Here’s my answer to the following question which was posted in my comments yesterday by Gary:

I’ve signed up for an evaluation of TC2000, which I was previously unaware of. However, after studying Worden’s videos and Help Contents on individual indicators, I’ve tried to find out if they would recommend where I could find info on how to interpret the combined indicators in regards to buy or sell points. Their reply was that they had none. Could you point out some of the useful indicator combinations that you’ve found to be reasonably accurate for determining buy/sell points?

For information about how to use indicators to determine buy/sell points it’s probably best to read some books on technical trading. A great place to start is Alan Farley’s ‘The Master Swing Trader‘. He gives many good examples of how to build a system using different indicators and/or patterns. There’s also a lot of good info in ‘Trading for a Living‘, ‘Trade Your Way to Financial Freedom‘ and ‘Japanese Candlestick Charting Techniques‘. Finding a set of indicators is one of those things that you just have to test for yourself to see what works for you, and more importantly, what you’re comfortable with. Having said that I’ll answer your question now…

I’m a big fan of visual indicators. They make it very easy to get a quick read on a chart. I can rule out charts very quickly using the combination of indicators that I use. They are: Japanese candlesticks, Daryl Guppy’s ‘multiple moving averages’, Bollinger Bands, stochastic, on balance volume (OBV) and volume.
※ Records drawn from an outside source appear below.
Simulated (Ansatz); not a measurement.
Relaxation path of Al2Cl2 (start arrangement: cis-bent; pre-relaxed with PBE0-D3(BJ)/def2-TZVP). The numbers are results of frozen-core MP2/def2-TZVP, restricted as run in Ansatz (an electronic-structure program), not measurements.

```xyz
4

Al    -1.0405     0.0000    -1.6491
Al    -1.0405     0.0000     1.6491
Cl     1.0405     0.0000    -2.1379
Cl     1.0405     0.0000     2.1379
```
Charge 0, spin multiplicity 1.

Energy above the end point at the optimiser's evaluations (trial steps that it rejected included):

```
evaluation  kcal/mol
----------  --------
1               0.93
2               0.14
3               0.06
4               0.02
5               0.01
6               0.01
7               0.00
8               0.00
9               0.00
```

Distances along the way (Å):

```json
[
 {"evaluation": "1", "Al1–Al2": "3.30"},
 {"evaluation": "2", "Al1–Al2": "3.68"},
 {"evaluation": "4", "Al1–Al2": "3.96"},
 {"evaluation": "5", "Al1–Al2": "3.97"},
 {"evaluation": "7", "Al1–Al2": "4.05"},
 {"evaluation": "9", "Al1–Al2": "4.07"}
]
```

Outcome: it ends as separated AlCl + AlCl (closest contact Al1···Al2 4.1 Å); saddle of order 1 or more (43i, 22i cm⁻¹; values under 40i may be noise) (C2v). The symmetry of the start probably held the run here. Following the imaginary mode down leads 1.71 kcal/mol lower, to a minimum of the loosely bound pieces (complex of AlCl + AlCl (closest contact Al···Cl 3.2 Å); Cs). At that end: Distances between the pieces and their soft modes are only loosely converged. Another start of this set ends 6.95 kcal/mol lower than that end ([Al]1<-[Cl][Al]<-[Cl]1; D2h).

Probably 90% of the stocks that make my trading candidates list caught my attention because of some candlestick pattern. For example, I might be looking at the results of my scan for hammer patterns. I can quickly scan through the stocks that made hammers and see if any of the other indicators confirm a bullish reversal. The very first thing I do is look at the moving averages. If they’re not sloping higher I just hit the space bar and move to the next stock. (I’d do the opposite if I were looking at my shooting star scan to find shorts.) Things that I’d want to see would be a buy signal on the stochastic, the hammer printing on one or more moving averages or coinciding with the middle or lower Bollinger band. If some of those conditions were met then I’d look at OBV and volume to make sure they weren’t diverging.

Here are a few other scans that I run to find trading candidates — I sort my universe of stocks by %b and then look for signs of a reversal (by looking at the candles and the other indicators) near one of the bands. I do that by looking at stocks that are near the upper band (%b of 1 and higher), middle band (%b of .45 to .55) and near the lower band (%b around 0 and lower). I go through the same process with a scan that filters out stocks that have retraced a certain amount over the last month. I also look at stocks that are making new highs and those that have made new highs in the last 10 days. I’ll usually just put a note on them and watch them each day to see if they give an attractive entry point. Narrowest Range in 5 days (NR5) and NR7 scans often give good candidates too although I’ve usually seen them on one of the candlestick scans by the time I get to that scan. Some of the other scans that I find useful are what I call ’swing high’ and ’swing low’ scans. I have 3 of each of those scans — Swing High 1, 2 and 3 and Swing Low 1, 2 and 3. For example, ’swing high 3′ finds stocks that made a 21 day high 3 days ago, and subsequently made lower highs each of the next three days.

Once stocks make it to my candidates list my entries are typically above yesterday’s high for longs and below yesterday’s low for shorts. Those entry points may vary but the idea is that I want the stock to start moving in my anticipated direction before I get in. I think I basically covered how I exit positions in my ‘breaking it down‘ post. The one big difference is that now I use trailing stops a lot more than I used to. I’ve found that exiting at an expected number, % gain or on a band tag often leaves a lot of money on the table.

Hopefully you have a better idea of the indicators that I use. Please keep in mind that those are just what works for me. If you ask 100 traders you’ll probably get 101 different responses. I do think it’s important not to get too caught up in finding a perfect set of indicators. In my opinion time is better spent working on exits, expectancy, position sizing, etc. I read somewhere (maybe one of Gary B. Smiths articles) that technical analysis just gives traders the confidence to ‘pull the trigger’. I think that’s very true. Any set of indicators is just going to (hopefully) give you a slight edge. But it’s your money management that’s going to make or break you.